Krazy Kat: The Comic Art of George Herriman

Reviewed by Bill Boichel

Where to begin with such a book.  It is clearly and definitely the best book ever done on Krazy Kat, which is, at least in our estimation, the greatest work ever produced in comics form. Ergo, it is, Copacetically speaking, the best single volume of comics ever produced.  In other words, it wins the Deserted Island Award™:  If there were one comics related book we’d take with us to a deserted island, this would undoubtedly be it.  And as if that weren’t enough, it has now been reissued in an economy softcover edition that’ll only set you back a double sawbuck.  Think of it – a lifetime of pleasure and consolation for what it would cost you to spend a few hours in a bar.  And they say there is no God.

For sheer aesthetic achievement, narrative inventiveness, psychological incisiveness, cultural significance, and creative ebullience, Krazy Kat, the masterpiece in comics that George Herriman produced on a daily* basis from 1913 through 1944 cannot be beat. This volume provides a judiciously selected, finely reproduced and intelligently arranged collection of George Herriman’s work accompanied by an engrossing account of his life and career.

By way of introduction, the authors made the amazingly apt decision to start things off by reprinting Gilbert Seldes’s one-of-a-kind essay, “The Krazy Kat That Walks by Himself,” that appeared originally as one of the chapters of his volume, The Seven Lively Arts, published in 1924 .  A brief biography of Herriman’s formative years provides the reader with some potential insights into his character and its bearing on his subsequent creations before getting to the main act.

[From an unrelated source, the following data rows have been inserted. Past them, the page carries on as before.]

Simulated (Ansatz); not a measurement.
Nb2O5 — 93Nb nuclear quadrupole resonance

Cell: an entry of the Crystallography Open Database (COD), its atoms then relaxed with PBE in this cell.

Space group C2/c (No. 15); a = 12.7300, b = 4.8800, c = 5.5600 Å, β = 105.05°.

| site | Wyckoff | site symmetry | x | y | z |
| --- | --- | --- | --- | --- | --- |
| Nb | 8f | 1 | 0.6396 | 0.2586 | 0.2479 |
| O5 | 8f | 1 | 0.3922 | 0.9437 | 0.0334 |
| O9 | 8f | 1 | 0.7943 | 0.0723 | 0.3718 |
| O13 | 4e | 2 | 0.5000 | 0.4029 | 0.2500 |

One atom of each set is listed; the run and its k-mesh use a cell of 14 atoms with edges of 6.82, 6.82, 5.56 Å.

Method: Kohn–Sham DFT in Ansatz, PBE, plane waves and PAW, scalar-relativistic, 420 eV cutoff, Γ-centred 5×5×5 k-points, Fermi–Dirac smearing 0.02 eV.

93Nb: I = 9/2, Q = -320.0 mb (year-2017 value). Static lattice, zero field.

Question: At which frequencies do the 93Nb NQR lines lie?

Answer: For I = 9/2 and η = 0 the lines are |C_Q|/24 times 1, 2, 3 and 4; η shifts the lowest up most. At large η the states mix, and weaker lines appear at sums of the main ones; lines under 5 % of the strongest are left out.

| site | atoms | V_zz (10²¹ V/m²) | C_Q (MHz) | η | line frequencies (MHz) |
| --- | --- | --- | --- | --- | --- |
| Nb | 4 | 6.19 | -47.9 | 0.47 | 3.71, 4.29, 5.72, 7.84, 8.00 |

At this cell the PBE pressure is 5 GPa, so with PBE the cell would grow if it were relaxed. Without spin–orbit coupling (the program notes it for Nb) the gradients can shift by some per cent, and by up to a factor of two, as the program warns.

The dawning of a new century coincided almost exactly with the birth of a new mass-market medium for the communication of artistic expression and the beginning of George Herriman’s artistic career working within that medium, which, for lack of a better name, has come to be known as comics.   Beginning with Herriman’s early years as a journeyman illustrator who hopped a freight to the Big Apple in hopes of making it as a cartoonist (which he succeeded at almost immediately, but not before a short stretch as a Coney Island sign painter and side show barker), then detailing his involvement in the early development of the comic strip that followed fast and furious on the heels of the introduction of Richard Outcault’s The Yellow Kid, the authors present an engaging account of the early days of the comic strip as seen through Herriman’s experiences.

Illustrations, political cartoons and comics strips all served the paramount function of catching the public’s eye and thereby boosting the circulation of the newspaper in which they appeared.  Herriman proved himself adept at all three and early on caught the attention of what was perhaps the most important eyes of all, those of William Randolph Hearst, the powerful newspaper magnate upon whom Orson Welles based the title character of his landmark film, Citizen Kane.    While Herriman was to leave and/or be lured away from Hearst papers on numerous occasions during the first decade of his career, he eventually settled with the newspaper syndicate controlled by Hearst, whose patronage was to ultimately prove crucial to Krazy’s longevity.

Herriman produced many different comic strips during the decade that preceded his creation of Krazy Kat. They’re all discussed here and are accompanied by reproductions of representative examples. In fact, Krazy and Ignatz first appeared in one of these strips.  Running along the empty white space at the foreground of the July 26, 1910 installment of “The Dingbat Family”– which the authors of this esteemed volume have unearthed and presented for our erudition– in what may have been simply a half-conscious doodle to fill up the space while killing time at his desk in the Hearst offices, Herriman drew the historical first beaning of Kat by Mouse.  The rest, as they say, is history, and this book does an admirable job of reporting it.

The bulk of the book is, blissfully, filled with high quality reproductions of the strips themselves.  Most of the daily strips — which are only a small minority, the bulk being, for obvious reasons, the Sunday Pages — are reproduced from what is in almost all cases the best remaining source, the syndicate proofs.  Of the wonderful Sunday pages, the authors managed to assemble quite a few originals to reproduce, primarily of those that originally appeared in black & white, which is how the strip ran in newspapers from 1916 through 1933.  The strips that ran after 1933 and which originally appeared in color are here reproduced from mint condition copies of the actual newspapers in which they originally ran.

A selection of photographs of Herriman, his family and his friends round out this eminent volume which provides the gentle reader with a joyful bounty of what is still comics’ greatest creation.